I needed to make money, so I had to
work more and write less.
4. We moved to
Chicago and were getting free cable.
Yes. It was a dilemma. My roommate
and I were getting free cable. We have no Tivo, so use of a landline is
completely useless by our means and the fact that I didn’t want to get
dial up service just for internet browsing. So, we had to weigh our
options. Get free basic cable with no internet. Or pay for cable and have
internet. It’s like the drunken bar question ”If you were given a million
dollars, but you had to give up watching TV for the rest of your life,
would you do it?” Well, we tried to go for the former and after the fourth
month it became too much, we broke down, got the Internet, REAL cable and
HBO Espanol.
5. Most importantly I became a ladykiller.
Let me elaborate...
About seven months ago I got a call
from Matt. We discussed his frustration of another idea of his that was
stolen. This time probably consisted of Pepsi Edge and C2., which he
thought up years before, which I could attest. I got a phone call at 6 am
on a Sunday a year before with this voicemail.
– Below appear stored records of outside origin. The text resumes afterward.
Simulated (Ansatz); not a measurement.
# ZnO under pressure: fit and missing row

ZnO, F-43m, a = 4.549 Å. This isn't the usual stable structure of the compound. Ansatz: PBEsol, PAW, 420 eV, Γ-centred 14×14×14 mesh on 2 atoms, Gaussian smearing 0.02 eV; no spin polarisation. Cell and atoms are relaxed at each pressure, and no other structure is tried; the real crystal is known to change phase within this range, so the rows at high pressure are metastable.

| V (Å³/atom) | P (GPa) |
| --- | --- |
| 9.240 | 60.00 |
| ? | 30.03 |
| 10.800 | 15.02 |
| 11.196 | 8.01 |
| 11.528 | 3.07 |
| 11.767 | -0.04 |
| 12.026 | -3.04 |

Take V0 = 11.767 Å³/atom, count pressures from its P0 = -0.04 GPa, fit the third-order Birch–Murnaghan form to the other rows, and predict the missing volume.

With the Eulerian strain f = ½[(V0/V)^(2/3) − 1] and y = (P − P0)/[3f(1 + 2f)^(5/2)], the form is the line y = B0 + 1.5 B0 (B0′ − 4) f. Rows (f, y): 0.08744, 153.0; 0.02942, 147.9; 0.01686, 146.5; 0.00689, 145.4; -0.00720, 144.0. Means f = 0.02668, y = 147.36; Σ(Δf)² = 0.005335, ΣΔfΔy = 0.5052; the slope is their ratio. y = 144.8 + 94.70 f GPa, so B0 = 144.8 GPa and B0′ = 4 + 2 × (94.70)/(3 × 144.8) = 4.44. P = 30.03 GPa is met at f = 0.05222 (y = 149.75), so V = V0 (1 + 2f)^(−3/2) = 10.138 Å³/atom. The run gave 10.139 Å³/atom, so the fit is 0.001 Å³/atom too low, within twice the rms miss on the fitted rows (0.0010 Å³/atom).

“Eh. It’s me! So I’ve been thinking.
You like Coke or Pepsi, whatever your preference is, but you don’t like
all the calories, but you also hate diet drinks. So you’ve had to come to
grips with one or the other. But wait! Lets say there’s a drink that is
HALF-Pepsi and HALF-DIET Pepsi. You still have the scrumptious taste of
regular Pepsi, but with half the calories. It’s Pepsi-Half!! You LIKE
Pepsi half!! click)
I saved that message for a month
before Sprint deleted it automatically after exceeding its time.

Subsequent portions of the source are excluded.